You can take these techniques and alter them for all other routes into your organisation. A file-upload on a website? An SFTP service etc.

Hope that helps

 

 

13 Comments

  1. Boris Brezansky says:

    Hello, is it possible to use JS2PDFInjector for batch processing of multiple PDF files? We need to inject Script to more than 1.000 of PDFs.
    Thanks.

    1. cornerpirate says:

      Hi Boris,

      Interesting why do you need that functionality? Just out of curiosity.

      Also the source is in GitHub. It was as simple as changing the source of the filename to inject into and the JS file to include from fileChooser to being a command line argument from the sys.args array. I have made an update, recompiled and tested that it works.

      New command line usage:

      java -jar JS2PDFInjector.jar

      To do bulk file insertion (assuming the same JS file is used in every case) use a for loop in bash:

      for pdf in /path/to/pdfs/*.pdf
      > do
      > java -jar dist/JS2PDFInjector.jar $pdf /path/to/js/inject.js
      > done

      Hope that helps

      1. Boris says:

        Hi, I need to inject multiple PDFs in one step and quite fast, so that´s why I needed the command line solution. The update is great and it works perfect. I´m not that familiar with Java, that´s why I didn´t looked at the source code yet.
        Anyhow thanks a lot, it really helped me.

    2. cornerpirate says:

      I know it took ages. But eventually I added in how to use this “headless”. It can now be scripted as a result because it is now command line arguments.

  2. Lucy Lasbrey Donovan says:

    please does this still work? i tried it out but it doesn’t execute my .js file when injected pdf is opened. just curious to know if it still works and also the version of adobe it works on to top up my security

    1. cornerpirate says:

      They may have finally killed it in Adobe. In which case a lovely part of Internet history will slowly close 😀

      1. Lucy Lasbrey Donovan says:

        ok. that’s pretty nice. but I’ll like to know if other pdf readers like foxit are still prone to this

      2. cornerpirate says:

        I have only used this in environments which used adobe because that was most enterprise customers. Plus I haven’t needed this project in approximately 2 years myself. Though others seem to be finding a use for it!

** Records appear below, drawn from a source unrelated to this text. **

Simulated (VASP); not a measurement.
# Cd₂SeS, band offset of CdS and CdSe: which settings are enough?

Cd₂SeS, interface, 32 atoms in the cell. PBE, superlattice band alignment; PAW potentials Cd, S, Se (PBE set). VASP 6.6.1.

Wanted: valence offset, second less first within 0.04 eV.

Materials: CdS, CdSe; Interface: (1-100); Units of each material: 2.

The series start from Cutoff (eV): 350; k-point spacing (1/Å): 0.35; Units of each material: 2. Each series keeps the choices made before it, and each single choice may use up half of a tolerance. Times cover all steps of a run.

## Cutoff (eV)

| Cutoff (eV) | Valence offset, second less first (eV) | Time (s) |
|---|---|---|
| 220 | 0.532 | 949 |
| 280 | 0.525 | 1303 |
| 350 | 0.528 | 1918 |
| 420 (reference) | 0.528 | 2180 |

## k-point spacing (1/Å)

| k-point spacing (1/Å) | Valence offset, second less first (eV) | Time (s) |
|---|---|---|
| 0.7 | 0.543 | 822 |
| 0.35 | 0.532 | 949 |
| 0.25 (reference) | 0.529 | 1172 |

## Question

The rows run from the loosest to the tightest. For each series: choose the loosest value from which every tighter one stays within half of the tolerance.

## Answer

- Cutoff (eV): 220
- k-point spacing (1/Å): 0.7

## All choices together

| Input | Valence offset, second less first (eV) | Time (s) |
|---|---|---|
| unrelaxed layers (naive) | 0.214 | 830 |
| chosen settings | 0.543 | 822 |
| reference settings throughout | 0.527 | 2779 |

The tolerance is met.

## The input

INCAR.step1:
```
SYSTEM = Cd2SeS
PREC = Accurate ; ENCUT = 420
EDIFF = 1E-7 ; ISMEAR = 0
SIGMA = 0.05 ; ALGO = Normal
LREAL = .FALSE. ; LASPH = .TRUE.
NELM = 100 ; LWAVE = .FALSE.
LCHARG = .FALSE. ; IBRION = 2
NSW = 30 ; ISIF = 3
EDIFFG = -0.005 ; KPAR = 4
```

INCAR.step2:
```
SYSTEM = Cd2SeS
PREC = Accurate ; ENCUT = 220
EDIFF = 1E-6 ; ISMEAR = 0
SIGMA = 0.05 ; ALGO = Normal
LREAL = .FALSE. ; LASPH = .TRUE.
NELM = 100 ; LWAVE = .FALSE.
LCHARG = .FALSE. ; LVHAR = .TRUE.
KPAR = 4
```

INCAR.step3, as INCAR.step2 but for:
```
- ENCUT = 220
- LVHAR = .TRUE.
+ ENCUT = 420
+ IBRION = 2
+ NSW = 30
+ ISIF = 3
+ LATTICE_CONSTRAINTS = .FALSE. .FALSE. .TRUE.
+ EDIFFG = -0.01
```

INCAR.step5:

        When I opened it in Foxit back in the day I don’t think it executed JS. Mileage varies on this one and the only place I can ever guarantee it worked was Adobe. It could well have been an Adobe specific extension.

        If it is not working in the most recent Adobe then eventually it will die out as a technique. Sorry that this is not probably the answer you were looking for!

    2. Dhruv Patil says:

      yes it’s working for me

      1. lssbrey says:

        what version of Adobe did it work on.

      2. lssbrey says:

        what version of Adobe did it work for you. I will like to know cuz I need to try this out

  3. ndv says:

    Thanks for this I was able to inject js code into my pdf.

    But this is only my first step.

    What I want to do is inject javascript into my pdf and my javascript should hide all the pdf content is that possible?
    (I will actually have a text submit form and validate on my server if the text is correct then show the pdf content)

    I have read some adobe javascript api but still i’m just a newbie so just want to make sure it can do what i want before i proceed.

    1. cornerpirate says:

      Glad that it helped you add JS into a PDF. Unfortunately I am unable to help you go further than an alert box. I have never developed an application using Adobe’s JS. I merely needed to check if email systems removed JS or not.